Yale linguists attend NELS

November 15, 2017

Assistant Professor Jim Wood, Lecturer Matt Barros, and graduate student Matt Tyler presented at the Annual Meeting of the North East Linguistic Society (NELS), held this year at the University of Iceland.

Matt Tyler spoke about the syntax–prosody interface: the relationship between the structure of a sentence and its pronunciation. When a person utters a sentence, the pronunciation of that sentence includes cues that indicate the structure of that sentence. For example, a parenthetical phrase might be surrounded by brief pauses, indicating that the words of that phrase should be grouped together. Other kinds of phrases might be characterized by patterns in their pitch contours. Prosodic cues such as intonation, timing, or stress group sentences into subdivisions. These subdivisions resemble, but are not identical to, the syntactic phrase structures of sentences. One discrepancy between prosodic and syntactic structure exists between words and prosodic words. While nouns and verbs are typically grouped as individual words by prosodic cues, functional words such as articles or prepositions are grouped as if they were part of other words. According to Match Theory, it has traditionally been thought that this occurs because the rules responsible for determining prosodic structure ignore functional words, so that they end up sounding like parts of other words. However, Matt’s talk argued that prosodic rules do not ignore functional words by default, and that we should instead consider functional words to come with lexical information explicitly specifying that they should not be considered prosodic words. This proposal is used to explain certain interactions previously unaccounted for.

Jim and Matt Barros gave a talk called Case (mis)matching in fragment answers. Their talk dealt with a type of sentence called fragment answers. Fragment answers occur when a question is answered with a declarative sentence that resembles the question, except with material omitted. For example, consider the following dialogue.

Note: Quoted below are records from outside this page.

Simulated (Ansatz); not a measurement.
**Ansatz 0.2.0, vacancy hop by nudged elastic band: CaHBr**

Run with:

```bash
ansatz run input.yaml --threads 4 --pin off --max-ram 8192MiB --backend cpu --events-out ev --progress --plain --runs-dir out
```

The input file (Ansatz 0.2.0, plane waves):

  • Whom did they help first? Olafur.

According to current linguistic theory, the answer Olafur is really an abridged version of the longer answer They helped Olafur first. This longer answer mirrors the question in terms of structure, and the fragment answer is derived by omitting They helped and first. A major question regarding fragment answers is what exactly it means for the answer to “resemble” the question. Some believe that the question and answer must have a similar structure; others believe they must have a similar meaning. To investigate this question, Jim and Matt examined fragment answers in Icelandic. In this language, verbs may require subjects and objects to bear certain cases. Sometimes, but not always, the meaning of the verb changes depending on which case is assigned to subjects and objects. With fragment answers in Icelandic, if case assignment changes the meaning of the verb, then the wh-word must have the same case as the corresponding subject or object in the fragment answer. If not, then the wh-word and the answer may have different cases, as long as they are both compatible with the verb. Based on these observations, Jim and Matt developed an analysis for fragment analysis in the Minimalist theoretical framework that enforces structural similarity between the question and the answer.

Finally, Jim presented a poster on the structure of Icelandic verbal phrases. According to modern linguistic theory, words and phrases may “move” from one part of a sentence to another. For example, sentence 2 below can be formed from sentence 1 by moving the phrase taken them from me to the beginning of the sentence.

  1. They have taken them from me.
  2. Taken them from me, they have.

Jim’s poster argued that in Icelandic, all words in verbal phrases move elsewhere. Consequently, Icelandic does not have a sentence analogous to sentence 2 above. If we assume that 2 is formed by moving the verbal phrase in 1, then moving a verbal phrase in Icelandic would have no effect because everything from the verbal phrase has already moved elsewhere. Using this analysis, Jim’s poster explains certain word order patterns in Icelandic, and describes some special cases in which words might actually remain in the verbal phrase.

In addition to the three Yale presentations, undergraduate alum Nick Huang gave a presentation entitled The bound possessor effect: a new argument for the phasehood of definite DPs. Nick recently graduated from Yale College, where he worked on the Yale Grammatical Diversity Project with Professor Raffaella Zanuttini. Nick is now a graduate student at the University of Maryland.

NELS was held from October 27 to October 29 in Reykjavik, Iceland. The program and abstracts are available on the conference website.